Saturday, 5 January 2013

The Silo Effect

Over the last few years a term has crept into business and managerial circles for a condition that we've being especially feeling the effects from within technology. It's the Silo effect.

The name comes from farm silos which house different types of grain. Analogous to political divisions within large organisations which represent the departments. Each department has its own clearly defined internal structure. Communication flows from the lower level staff to the department head. In larger organisations there may be several levels of management within each Silo. Communication between departments or silos only occurs at the top level and then usually only during formal meetings with all department heads present. 


Abandoned Grain Silo
This deficiency of communication causes departmental thinking to lack ideas and information from other departments feeding off only creativity from within the silo. It propagates feelings of self importance and keeps the power of synergy from working; the idea that the whole can be greater than the sum of its parts. Each silo comes to believe that it is the dominant structure bidding against other silos for shares of capital with which to further its empire. Often without realising it the organisation is in competition with itself which leads to a self destructive spiral driven by insular thinking of self preservation. Viewing the organisation as an organism it as if its own immune system has turned on it.

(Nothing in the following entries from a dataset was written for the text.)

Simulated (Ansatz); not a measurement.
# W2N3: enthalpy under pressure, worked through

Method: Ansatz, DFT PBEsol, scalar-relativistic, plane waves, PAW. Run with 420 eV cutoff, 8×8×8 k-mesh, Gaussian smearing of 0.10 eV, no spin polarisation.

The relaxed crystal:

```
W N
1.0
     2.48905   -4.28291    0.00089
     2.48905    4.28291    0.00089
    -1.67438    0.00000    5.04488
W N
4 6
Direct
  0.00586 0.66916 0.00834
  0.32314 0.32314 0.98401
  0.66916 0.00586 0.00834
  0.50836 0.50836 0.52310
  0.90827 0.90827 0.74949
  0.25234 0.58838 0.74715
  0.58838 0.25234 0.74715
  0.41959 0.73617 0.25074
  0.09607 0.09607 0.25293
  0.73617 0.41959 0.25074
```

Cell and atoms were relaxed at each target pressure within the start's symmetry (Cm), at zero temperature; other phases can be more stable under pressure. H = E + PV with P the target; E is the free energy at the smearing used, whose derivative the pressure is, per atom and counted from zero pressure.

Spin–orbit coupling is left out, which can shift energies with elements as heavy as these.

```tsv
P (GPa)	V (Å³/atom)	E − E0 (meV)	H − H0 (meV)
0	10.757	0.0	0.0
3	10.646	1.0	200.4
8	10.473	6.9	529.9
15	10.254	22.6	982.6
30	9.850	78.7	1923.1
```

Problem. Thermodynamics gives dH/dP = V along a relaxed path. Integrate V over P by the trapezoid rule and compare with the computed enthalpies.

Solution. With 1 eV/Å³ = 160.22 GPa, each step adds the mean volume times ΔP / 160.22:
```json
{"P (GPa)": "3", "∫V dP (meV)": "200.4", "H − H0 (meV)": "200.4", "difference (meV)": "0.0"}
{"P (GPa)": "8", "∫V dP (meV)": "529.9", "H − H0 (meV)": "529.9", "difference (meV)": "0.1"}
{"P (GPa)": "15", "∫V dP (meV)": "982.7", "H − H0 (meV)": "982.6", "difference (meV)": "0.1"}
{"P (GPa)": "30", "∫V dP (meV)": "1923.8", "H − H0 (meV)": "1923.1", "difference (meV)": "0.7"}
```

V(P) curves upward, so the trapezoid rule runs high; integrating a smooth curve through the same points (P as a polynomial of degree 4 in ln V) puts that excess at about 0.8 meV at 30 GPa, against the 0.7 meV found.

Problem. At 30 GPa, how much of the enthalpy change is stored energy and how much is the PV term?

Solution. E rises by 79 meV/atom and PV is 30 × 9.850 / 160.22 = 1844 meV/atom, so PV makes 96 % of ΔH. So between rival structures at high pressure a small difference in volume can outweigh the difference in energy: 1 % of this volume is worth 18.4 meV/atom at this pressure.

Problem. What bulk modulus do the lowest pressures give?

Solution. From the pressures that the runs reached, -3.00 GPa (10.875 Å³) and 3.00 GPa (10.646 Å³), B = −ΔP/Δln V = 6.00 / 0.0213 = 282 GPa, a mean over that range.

The Silo effect for IT systems and services of the organisation is often pronounced and one with which I've had first hand experience on a number of occasions.
Going by a many different nomenclatures, the IT support / services teams role is to provide the Information Technology services which the organisation can utilise to conduct its business. Depending upon the type of organisation these services can be seen as little more than tools to help get the job done or in the case of businesses like Amazon are integral to the very business model they rely on.
In any case these services and systems are becoming exponentially more complex and interconnected as we take advantage of the acceleration provided by Moore's law.
Staff within the IT support / services team are the most qualified and experienced with all aspects of IT hardware and software and should be the team that chooses which platforms and applications etc. to adopt for the good of the business.

This however is often not the case. The Silo effect causes elements within each team to dictate which IT tools they require. Little regard if any is placed upon how that requested platform or application will interoperate with existing technology in other departments which ultimately must share and access similar data.

Usually it goes something like this, the finance director requests a new application at a senior staff meeting. They've recently hired a new finance exec and he informs them that this software offers features which their current one doesn't and besides he's used it for many years and most of their competition use it. They have already been in touch with a sales partner for the application and only require paperwork signing to complete the purchase. The IT support team will be provided with the application when it arrives and will be expected install, manage and support this new product.
At no point were the IT support team called in to consult with the finance team on whether this new product was the best way to go, whether the partner outlet was the best place to procure or how it would interoperate with existing technology.

The result is often a mix of software systems demanded by different departments which are not designed to talk together leaving the IT support team to hire additional specialist staff, train existing staff and spend significant amounts of time ensuring that data can flow from one app to the next often by writing their own code to ensure it does. Of course it never works properly, is in a constant state of flux and the IT services team get a bad name.
Occasionally it works in reverse with IT services wanting to deploy new innovative technology across the organisation which will reduce TCO but the silos respond with claims that work they do requires existing systems and it would be impossible to change.

In my experience more often than not an analysis of benefits gained by adopting new requested software against the TCO over a measured period is not undertaken.
There is no disputing that the new software requested by xyz department will benefit the organisation because it offers new features which will increase productivity for that silo. But there is a case to be made that in enabling this new software to be interoperable with the rest of the technology in terms of how it is deployed, secured and outputs its data within n-tier platforms, we incur a greater cost than can be gained.

Until organisational structures are changed and silos broken, IT service teams will never be able to provide the best end-to-end solutions to take their businesses into the next era and many organisations which are not agile enough and working together at an inter-departmental level simply will not survive.